The cost of shipping Middle East crude to Asia, the world's busiest market for supertankers, may fall for a 12th day on signs oil companies are canceling bookings and waiting for the market to drop. Companies provisionally hire ships subject to port approvals and other conditions. It can take between one day and one week for an oil company to commit irrevocably to a ship rental and it costs nothing to cancel a conditional booking. Oil companies are "just fixing and failing and fixing and failing," Per Mansson, a tanker broker at Nor Ocean Stockholm AB, said by phone today. "They make a deal, wake up the next morning, see the market is lower, and fail it."
Chartering officials withheld cargoes since the end of 2007 to temper the fastest gain in tanker rates in at least 16 years in November and December on the benchmark voyage between the Middle East and Asia. That may have created a backlog of cargoes that will curb further declines, according to Mansson.
No new tanker bookings were reported today by shipbrokers. The London-based Baltic Exchange's benchmark assessment for voyages to Asia fell 4 percent to 166.88 Worldscale points yesterday, almost half the level it reached on Dec. 18.
There are 114 modern tankers available for hire within the next 30 days, according to a report today from Paris-based Barry Rogliano Salles. Yesterday there were 115.
Flat Rates
Worldscale points are a percentage of a nominal rate, or flat rate, for more than 320,000 specific routes. Flat rates for every voyage, quoted in U.S. dollars a ton, are revised annually by the Worldscale Association in London to reflect changing fuel costs, port tariffs and exchange rates.
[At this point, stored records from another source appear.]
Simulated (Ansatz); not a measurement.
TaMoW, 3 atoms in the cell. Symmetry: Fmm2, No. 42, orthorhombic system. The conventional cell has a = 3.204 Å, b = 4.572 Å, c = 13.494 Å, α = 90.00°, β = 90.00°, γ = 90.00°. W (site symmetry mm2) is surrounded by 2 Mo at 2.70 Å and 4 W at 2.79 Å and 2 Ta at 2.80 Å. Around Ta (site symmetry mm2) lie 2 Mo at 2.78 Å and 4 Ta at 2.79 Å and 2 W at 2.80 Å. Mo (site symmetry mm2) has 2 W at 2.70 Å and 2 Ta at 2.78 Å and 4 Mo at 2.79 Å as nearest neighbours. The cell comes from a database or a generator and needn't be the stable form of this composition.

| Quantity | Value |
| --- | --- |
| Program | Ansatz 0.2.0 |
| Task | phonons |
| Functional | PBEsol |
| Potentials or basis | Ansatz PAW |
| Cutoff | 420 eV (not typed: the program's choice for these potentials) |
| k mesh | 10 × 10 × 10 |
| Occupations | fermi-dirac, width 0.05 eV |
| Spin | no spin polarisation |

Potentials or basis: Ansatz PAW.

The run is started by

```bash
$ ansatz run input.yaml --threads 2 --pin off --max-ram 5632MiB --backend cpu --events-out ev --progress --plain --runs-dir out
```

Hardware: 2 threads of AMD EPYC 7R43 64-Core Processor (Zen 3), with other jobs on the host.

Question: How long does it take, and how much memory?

Each flat-rate assessment gives owners and oil companies a starting point for negotiating hire rates without having to calculate the value of each deal from scratch.
At 166.88 Worldscale points, owners of double-hulled very large crude carriers, or VLCCs, can earn about $134,947 a day on a 39-day round trip from Saudi Arabia to South Korea, based on a formula by R.S. Platou, an Oslo-based shipbroker, and Bloomberg marine fuel prices.
Frontline Ltd., the world's biggest VLCC operator, said Nov. 15 it needs $30,000 a day to break even on each of its supertankers.
Bookings for VLCCs sailing from the Middle East to Asia account for 47 percent of global demand for the carriers, according to New York-based McQuilling Brokerage Partners LLP. Shipments to the U.S. and Caribbean, the second-biggest market, account for 14 percent of demand for supertankers.